Summer seemed to suddenly finish early this year. Almost with an audible thud as though someone had flicked the Fall switch. Still, as the temperature needs to plummet from an August high of 35 to minus 10 on the mountain tops by year end, I guess Mother Nature needs to get on with it. Which has got me thinking about the white stuff.
Japan benefits from the Kuroshio – a warm ocean current that swirls around from the tropical regions near Indonesia and Philippines. Sitting in the lee of the massive Eurasia continent at mid-latitudes, without this current Japan would likely be a dry, barren place. Fortunately, in wintertime, the warm, moist air that rides atop the Kuroshio smashes into the freezing blocks of atmosphere that roll south from the Arctic, generating bucket-loads of snow. Almost too much in some places, like the famous Snow Country along the Japan Sea west coast, where the white stuff piles up meters high. But in more central and easterly locations, it’s just right to create perfect conditions for skiing.
Japan's ski population is decreasing so there is more capacity these days for international skiers.
The number of Japanese skiers is decreasing as a result of a falling and aging total population, although there are still some amazingly active skiers in their 60s and 70s. This means that Japan’s copious ski infrastructure has more capacity these days for international skiers. A good example of this is the Hokkaido resort of Niseko. Remote from the major Japanese population centers on Honshu, this resort has aggressively targeted the international ski market.
Photo: Brian Chiu on Flickr
As a result of these efforts, for example, Japan has become the second largest international destination for Australian skiers, after neighboring New Zealand. Japan offers a counter-seasonal opportunity to down-under skiers, whose own season is in July/August. The low value of the yen offers very good value to international skiers, who can also have an oriental cultural experience as a bonus. Australia alone has a ski population of one million, meaning that in Japan’s winter QANTAS flights to Tokyo are more heavily laden with northbound Australian skiers than returning Japanese tourists.
But of course those of us on Honshu don’t need to stretch as far as catching the new bullet train to Hokkaido for great skiing options. Nagano hosted the 1998 Winter Olympics, and received its own bullet train in support. Just 90 minutes from Ueno will bring you within taxi distance of a host of good resorts. Hakuba is one of the most popular with a wide range of facilities. A little to the east is Sugadaira, with a large selection of gentle slopes weaving their way through forested terraces, ideal for intermediate skiers.
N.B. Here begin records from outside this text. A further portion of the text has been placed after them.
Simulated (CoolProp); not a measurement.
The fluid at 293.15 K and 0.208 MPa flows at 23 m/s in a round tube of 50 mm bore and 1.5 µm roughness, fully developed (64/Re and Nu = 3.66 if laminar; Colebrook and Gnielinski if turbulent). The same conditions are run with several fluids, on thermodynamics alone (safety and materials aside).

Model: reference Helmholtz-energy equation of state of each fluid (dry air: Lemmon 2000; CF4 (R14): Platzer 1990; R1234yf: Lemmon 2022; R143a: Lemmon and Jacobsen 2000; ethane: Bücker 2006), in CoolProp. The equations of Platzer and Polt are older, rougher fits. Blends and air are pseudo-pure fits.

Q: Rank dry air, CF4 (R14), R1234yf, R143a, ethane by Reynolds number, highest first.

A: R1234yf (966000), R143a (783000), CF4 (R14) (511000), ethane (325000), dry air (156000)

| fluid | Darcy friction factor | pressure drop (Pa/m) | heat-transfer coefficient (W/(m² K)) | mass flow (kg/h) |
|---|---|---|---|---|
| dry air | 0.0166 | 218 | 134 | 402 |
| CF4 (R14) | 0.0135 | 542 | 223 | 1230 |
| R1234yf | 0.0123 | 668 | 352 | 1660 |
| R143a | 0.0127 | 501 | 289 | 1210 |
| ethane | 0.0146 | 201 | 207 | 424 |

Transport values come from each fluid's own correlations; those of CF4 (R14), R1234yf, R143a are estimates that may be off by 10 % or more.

There are several ski resorts in the Fuji area.
Mt Fuji’s symmetrically white capped figure is a promotional icon for Japan’s winter. There are a couple of resorts on sacred Fuji itself, and a number close by that provide spectacular views of the big mountain, if not from the slopes themselves, at least en route to them. Fuji is on the main Tokkaido route connecting Japan’s three largest cities of Tokyo, Nagoya, and Osaka. So transport to the area is convenient with options of bullet train or several freeways for bus or car transport.
So, get those planks waxed. In no time at all we’ll be saying ‘snows up’. Will you be ready?